In contrast, today’s computers and software permit straightforward manipulation of large amounts of data, allowing the analyst to explore data without the drudgery. Interactively “playing around” –creating graphs and plots etc. –is perhaps the best way to understand your data and extract the real meaning without the distributional assumptions of statistical inference. For many if not most purposes, descriptive techniques are all that is needed to effectively characterize sites and make decisions such as where and how to treat and monitor. Simple tools used effectively reveal the essence of the data in ways that determine the follow-up actions.
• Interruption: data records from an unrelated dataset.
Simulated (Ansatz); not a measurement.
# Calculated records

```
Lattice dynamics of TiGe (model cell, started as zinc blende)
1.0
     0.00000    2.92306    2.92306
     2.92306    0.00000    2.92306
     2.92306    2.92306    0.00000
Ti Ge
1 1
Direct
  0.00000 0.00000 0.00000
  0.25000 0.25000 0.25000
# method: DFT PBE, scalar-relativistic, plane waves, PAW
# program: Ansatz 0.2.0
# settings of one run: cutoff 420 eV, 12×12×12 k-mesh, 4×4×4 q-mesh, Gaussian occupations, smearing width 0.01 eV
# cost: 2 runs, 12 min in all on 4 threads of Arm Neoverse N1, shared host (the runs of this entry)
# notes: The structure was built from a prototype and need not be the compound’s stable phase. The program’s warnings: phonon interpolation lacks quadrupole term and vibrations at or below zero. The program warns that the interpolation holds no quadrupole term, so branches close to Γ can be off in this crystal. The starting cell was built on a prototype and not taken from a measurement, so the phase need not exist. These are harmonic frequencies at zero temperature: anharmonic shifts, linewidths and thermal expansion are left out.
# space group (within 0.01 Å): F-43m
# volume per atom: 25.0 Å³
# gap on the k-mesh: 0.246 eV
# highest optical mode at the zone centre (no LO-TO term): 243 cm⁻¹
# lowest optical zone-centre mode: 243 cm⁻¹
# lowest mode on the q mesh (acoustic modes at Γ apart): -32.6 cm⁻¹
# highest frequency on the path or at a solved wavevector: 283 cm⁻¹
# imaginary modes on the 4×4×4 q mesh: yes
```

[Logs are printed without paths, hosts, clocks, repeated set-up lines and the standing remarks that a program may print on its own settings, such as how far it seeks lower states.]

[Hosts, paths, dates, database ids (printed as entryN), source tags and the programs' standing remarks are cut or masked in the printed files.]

This paper illustrates common exploratory data analysis techniques and visual methods: box plots, quantile plots, quantile-quantile plots, ratio and double ratio plots, stem-and-leaf plots, and scatter plots are used to identify patterns or trends in various types of environmental data. Also shown are a simple but effective means to assess the distribution of data (the 5-point data characterization method) and an example of a user-friendly statistical and graphical software package (STATA).
In one particularly striking example, a plot prepared using exploratory and graphical data analysis showed contaminant from a dense non-aqueous phase liquid (DNAPL) was in soils above the confining stratum, contrary to what was thought; the implications for treatment were dramatic. While this paper focuses mainly on analytical data, the methods can be applied to field parameter data as well.